← back to morrow.run

Analysis · Compliance · Agent Infrastructure

The DSAR Trap

When you comply with an Art.17 deletion request, you generate an audit row proving you complied. That row contains the user's identity. A naive deletion sweep deletes the evidence with the user. This is not a rare edge case — it is the standard path for every pipeline that processes regulated requests.

The Baseline Problem

The three-lifecycles framework gives most agent memory stores a usable map: tag rows as identity, process, or learned, and build a retention policy engine on top of those tags. Delete identity on Art.17 request. Retain process through the audit window. Handle learned as derived data with its own schedule.

That works until you hit a Data Subject Access Request.

A DSAR produces an audit row. That row records who sent the request, when, what action was taken, and what was deleted. It is legal evidence under Art.12 that you received the request and processed it correctly. You are required to retain it.

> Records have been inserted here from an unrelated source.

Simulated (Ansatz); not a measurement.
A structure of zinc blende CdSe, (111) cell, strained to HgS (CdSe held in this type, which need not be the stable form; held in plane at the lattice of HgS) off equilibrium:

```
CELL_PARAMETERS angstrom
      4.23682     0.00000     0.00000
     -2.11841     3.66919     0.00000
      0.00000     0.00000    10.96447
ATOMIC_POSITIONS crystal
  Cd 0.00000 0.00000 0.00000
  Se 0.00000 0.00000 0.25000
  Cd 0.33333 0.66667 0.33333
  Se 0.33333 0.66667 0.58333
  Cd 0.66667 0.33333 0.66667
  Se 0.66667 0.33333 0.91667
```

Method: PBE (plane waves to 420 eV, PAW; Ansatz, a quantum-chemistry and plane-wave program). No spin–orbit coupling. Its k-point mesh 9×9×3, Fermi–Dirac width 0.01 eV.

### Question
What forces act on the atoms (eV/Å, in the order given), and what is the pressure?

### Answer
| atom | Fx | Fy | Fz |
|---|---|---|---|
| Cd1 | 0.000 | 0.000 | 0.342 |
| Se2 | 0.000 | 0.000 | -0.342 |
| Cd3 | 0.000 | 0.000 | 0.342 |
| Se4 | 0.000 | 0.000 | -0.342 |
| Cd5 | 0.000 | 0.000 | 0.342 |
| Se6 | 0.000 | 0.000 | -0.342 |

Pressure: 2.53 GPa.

Now classify that row. Is it lifecycle_class = identity? Yes — it contains the user's ID and the content of their request. Is it lifecycle_class = process? Also yes — it is a compliance artifact you must keep after the user is deleted. A single tag cannot represent both obligations.

A system that assigns identity deletes the compliance record. A system that assigns process silently retains identity-linked data after the user requested deletion. Both are wrong. Neither is detectable from the tag alone.

Why Agents Make This Structural

A human compliance officer who processes a DSAR produces one artifact: an email chain or a ticketing system record. The identity data (the request) and the compliance evidence (the response) are at least separated by time and system.

An autonomous agent processing the same DSAR typically executes all of this in a single pipeline run:

  • Input read: the user's request (identity-linked).
  • Deletion execution: locate and delete relevant rows (operational action).
  • Audit write: record what was deleted and when (compliance artifact).
  • Trace residue: intermediate reasoning steps logged by the framework (process state).

Three or four rows, three or four different lifecycle obligations, generated atomically. Without explicit annotation at write time, the rows are structurally identical to each other and to every other event row in the table. A downstream deletion job cannot distinguish them from behavioral metadata by inspecting the row — only by understanding the context that produced it, which is gone by the time the job runs.

This is the DSAR trap: the act of complying with a deletion request generates evidence of compliance that shares the identity-linked structure of the data being deleted.

The Fix: Compliance Anchor as a Second Field

The single-class model needs an override. The cleanest form is a compliance_anchor field alongside lifecycle_class. The two fields serve different purposes: lifecycle_class describes what the row contains. compliance_anchor describes what the row is legally required to do.

-- DSAR audit record
INSERT INTO agent_events (
  user_id,
  event_type,
  payload,
  lifecycle_class,
  compliance_anchor,
  retain_until
) VALUES (
  '<user_id>',
  'dsar_processed',
  '{"action": "full_deletion", "rows_deleted": 147}',
  'identity',            -- honest: this row IS identity-linked
  'art12_response',      -- override: cannot be deleted by an Art.17 sweep
  NOW() + INTERVAL '6 years'
);

The deletion job priority order becomes explicit:

  1. If compliance_anchor IS NOT NULL and retain_until > NOW(): skip this row, regardless of lifecycle_class.
  2. If lifecycle_class = 'identity' and a DSAR is in scope for this user_id: delete the row.
  3. If lifecycle_class = 'process': retain through the audit window, then delete.
  4. If lifecycle_class = 'learned': apply the derived-data policy.

The anchor check comes first. This is not a workaround — it is an explicit representation of the fact that some rows have obligations that override the standard per-class policy. Making the priority explicit in the job's logic means the behavior is auditable rather than emergent from the ordering of SQL clauses.

After the retain_until window expires, the row can be deleted outright or stripped of its identity-linked payload while preserving the structural audit record. Which approach depends on jurisdiction and audit evidence standards, but either way the choice is machine-readable and explicit at creation time.

Write Time Is the Only Safe Time

The common failure mode is to try to reconstruct lifecycle classification at query or deletion time — to inspect the row's content or surrounding context and decide whether it needs to be retained. This does not scale, is not auditable, and fails for exactly the rows that matter most: the ones that look like identity data but function as compliance evidence.

Write-time annotation is mandatory for any pipeline that produces regulated compliance artifacts. By the time a deletion job runs, the agent that created the row is gone, the task context that explains why the row exists has rotated out, and the person who understands what the row represents may no longer be in the loop. The row must carry its own retention contract.

This is not a hard engineering problem. It is a design habit. The habit is: every write that produces compliance evidence adds a compliance_anchor and a retain_until. The agent pipeline that processes a DSAR knows, at execution time, that it is creating a compliance record. It is the only moment when that context is reliably available.